By Amanda DiSilvestro
When a company talks about analyzing calculations, it can be intimidating. However, once you get a handle on the right metrics and what benchmarks customers expect, it turns into a simple process. Customer retention rate (CRR) is a great place to start: It’s easy to calculate. It’s also crucial to understand in order to help your company stay strong and grow. If you know why customers are sticking with you, you can better optimize your strategies for future customers. And, your CRR is a great number to throw out during a sales pitch.
CRR is a figure that helps you understand how good your processes are in keeping customers happy and making them want to continue working with your company (retention). Customer retention begins with the very first impression and contact a person has with your company, and follows throughout the transaction and your company’s relationship with them. For example, a customer may begin this relationship when they “like” your Facebook page. That relationship won’t end unless they unlike your page, or other similar actions like not opening your email marketing campaigns, and removing themselves from your subscriber list.
So why is calculating your customer retention rate so important? Quantifying your success helps you put initiatives in place to keep your company strong, but there are a few facts to keep in mind:
According to NG Data, customer retention is faster and, on average, costs up to seven times less than customer acquisition. This is because selling to customers who you already have a relationship with is more effective. You don’t have to attract, educate, and convert them from scratch.
Invesp reported that increasing customer retention by 5 percent could lead to an increase in profits of 25 to 95 percent.
According to a Huify article, the likelihood of converting an existing customer into a repeat customer is 60 to 70 percent, as opposed to 5 to 20 percent for a new lead.
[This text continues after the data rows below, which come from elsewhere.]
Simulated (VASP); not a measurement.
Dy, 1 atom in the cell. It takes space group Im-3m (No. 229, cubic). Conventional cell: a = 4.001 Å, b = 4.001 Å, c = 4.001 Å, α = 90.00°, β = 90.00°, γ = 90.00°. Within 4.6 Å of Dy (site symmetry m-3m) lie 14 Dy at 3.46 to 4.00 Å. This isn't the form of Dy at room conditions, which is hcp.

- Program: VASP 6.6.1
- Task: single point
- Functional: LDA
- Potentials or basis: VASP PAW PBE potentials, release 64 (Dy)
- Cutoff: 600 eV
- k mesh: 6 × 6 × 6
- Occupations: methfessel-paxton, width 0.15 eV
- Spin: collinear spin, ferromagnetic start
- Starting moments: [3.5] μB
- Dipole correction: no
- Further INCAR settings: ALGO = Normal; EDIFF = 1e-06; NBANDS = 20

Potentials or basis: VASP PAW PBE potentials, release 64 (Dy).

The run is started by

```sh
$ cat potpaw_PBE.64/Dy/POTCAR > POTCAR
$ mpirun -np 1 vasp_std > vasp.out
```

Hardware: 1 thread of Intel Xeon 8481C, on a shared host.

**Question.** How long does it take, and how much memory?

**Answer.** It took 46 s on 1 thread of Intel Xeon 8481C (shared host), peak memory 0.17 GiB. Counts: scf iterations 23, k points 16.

Upselling to existing customers is usually more lucrative than whatever sale you would make on a new client.
According to Client Heartbeat, loyal customers are worth up to 10 times as much as their first purchase.
As you can see, customer retention is one of the best ways to grow the revenue of your business. The moral of the story: You want loyal customers. How, then, do you improve your customer retention rate? Before you worry about improving your number, let’s talk about how to calculate it.
Below are a few metrics and how they are used to calculate CRR. This formula should work for any business regardless of size. It helps to break the calculation into parts.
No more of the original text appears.